The troika issued a statement on Wednesday night confirming the conclusion of a seven-month review of the Greek adjustment program in which the country’s lenders appeared broadly positive about Greece’s prospects but highlighted banks’ capital needs and this year’s surplus as two key areas that need to be watched closely.
“The mission and the authorities agreed that the economy is beginning to stabilize and is poised for a gradual resumption of growth, broadly in line with our previous projections,” the International Monetary Fund, the European Central Bank and the European Commission said in a statement issued some 30 hours after the Greek government had announced the conclusion of the review. “Prices are adjusting and inflation remains well below the euro area average.”
Without identifying a specific figure, the troika acknowledged that Greece had exceeded its primary surplus target for 2013 but added that this was partly achieved due to one-off measures that would not apply this year.
“Preliminary estimates suggest the 2013 primary balance target was met with a substantial margin,” said the troika. “While only a small portion of this overperformance will carry over into 2014, we believe that the 2014 fiscal targets will also be met, taking into account the measures being implemented and planned.”
The lenders’ statement also indicated that a solidarity tax on incomes introduced in 2011 as an emergency measure could be extended beyond this year to 2015 as well to help the government meet its target of producing a 3 percent of GDP surplus by then.
The troika further drew attention to the issue of banks’ capital needs, indicating that it remains skeptical about the 6.4-billion figure presented by the Bank of Greece earlier this month based on stress tests carried out by BlackRock.
“According to the assessment of the mission teams, there are upside risks to the capital needs estimates, in particular, if the authorities and banks do not urgently and efficiently address the high level of nonperforming loans,” Greece’s lenders said. “Swift recapitalization of banks will strengthen their balance sheets. The Bank of Greece should remain vigilant in its oversight of the banking system and proceed forcefully in requiring banks to quickly work out their large stock of problem assets.”
The troika also called for a swifter private sector debt resolution process and insisted that the Hellenic Financial Stability Fund should maintain its current capital buffer “to meet future adverse contingencies.”
Greece’s lenders appeared broadly satisfied in terms of the country’s efforts on structural reforms. “The authorities are making progress on structural reforms to improve the growth potential and flexibility of the Greek economy and help create a fairer and more supportive environment for investment, growth, and job creation.”
In addition, Greece’s lenders gave an indication of the liberalization measures, as recommended by the Organization for Economic Cooperation and Development (OECD), that the coalition government has agreed to adopt.

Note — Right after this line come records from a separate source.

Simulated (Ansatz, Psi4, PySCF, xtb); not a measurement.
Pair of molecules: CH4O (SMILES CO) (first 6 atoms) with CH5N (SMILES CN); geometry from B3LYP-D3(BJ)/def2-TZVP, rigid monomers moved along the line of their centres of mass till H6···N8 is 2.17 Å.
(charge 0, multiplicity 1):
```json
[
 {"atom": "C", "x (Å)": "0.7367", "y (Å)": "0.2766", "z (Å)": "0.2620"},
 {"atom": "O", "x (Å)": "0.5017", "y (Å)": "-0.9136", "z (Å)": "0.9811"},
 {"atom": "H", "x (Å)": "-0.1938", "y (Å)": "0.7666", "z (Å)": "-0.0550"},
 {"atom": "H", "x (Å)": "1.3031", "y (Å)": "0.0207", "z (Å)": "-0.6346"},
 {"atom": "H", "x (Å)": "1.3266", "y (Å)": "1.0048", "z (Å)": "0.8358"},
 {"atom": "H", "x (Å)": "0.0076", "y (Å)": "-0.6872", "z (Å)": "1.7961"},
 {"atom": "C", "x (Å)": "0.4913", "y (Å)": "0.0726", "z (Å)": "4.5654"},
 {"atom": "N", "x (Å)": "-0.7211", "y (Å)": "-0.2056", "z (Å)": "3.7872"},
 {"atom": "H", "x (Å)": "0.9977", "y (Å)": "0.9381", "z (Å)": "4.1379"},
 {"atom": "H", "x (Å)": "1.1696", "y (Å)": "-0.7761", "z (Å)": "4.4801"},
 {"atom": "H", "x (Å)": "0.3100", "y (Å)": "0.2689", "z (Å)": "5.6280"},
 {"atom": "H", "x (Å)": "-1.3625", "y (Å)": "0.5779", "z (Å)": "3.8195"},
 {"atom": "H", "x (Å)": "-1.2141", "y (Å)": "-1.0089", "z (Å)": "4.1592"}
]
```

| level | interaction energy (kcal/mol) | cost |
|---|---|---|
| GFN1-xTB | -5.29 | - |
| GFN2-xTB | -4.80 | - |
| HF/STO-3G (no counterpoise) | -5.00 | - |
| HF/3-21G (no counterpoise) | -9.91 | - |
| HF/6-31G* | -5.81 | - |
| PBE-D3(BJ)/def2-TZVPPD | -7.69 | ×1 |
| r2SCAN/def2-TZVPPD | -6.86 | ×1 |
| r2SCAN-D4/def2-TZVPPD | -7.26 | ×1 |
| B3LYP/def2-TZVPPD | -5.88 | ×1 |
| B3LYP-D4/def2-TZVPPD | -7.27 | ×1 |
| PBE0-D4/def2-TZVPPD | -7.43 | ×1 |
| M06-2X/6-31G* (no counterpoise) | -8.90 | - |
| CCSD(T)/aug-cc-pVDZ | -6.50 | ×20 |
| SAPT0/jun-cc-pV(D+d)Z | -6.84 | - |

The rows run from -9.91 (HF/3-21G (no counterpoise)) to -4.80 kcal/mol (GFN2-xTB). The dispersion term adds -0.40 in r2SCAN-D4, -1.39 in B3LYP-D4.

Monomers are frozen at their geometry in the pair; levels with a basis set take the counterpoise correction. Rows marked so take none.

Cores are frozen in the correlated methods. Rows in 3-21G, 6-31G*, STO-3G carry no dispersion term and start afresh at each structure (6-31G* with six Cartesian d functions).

“They are committed to implementing a very large majority of product market reforms identified by the recent OECD study in the areas of food processing, tourism, building materials, and retail; to taking concrete measures to liberalize the transport and rental markets and open up closed professions; and to reducing social security contribution rates and nuisance taxes,” the statement said.
Athens has so far remained silent on this aspect of its agreement with the troika.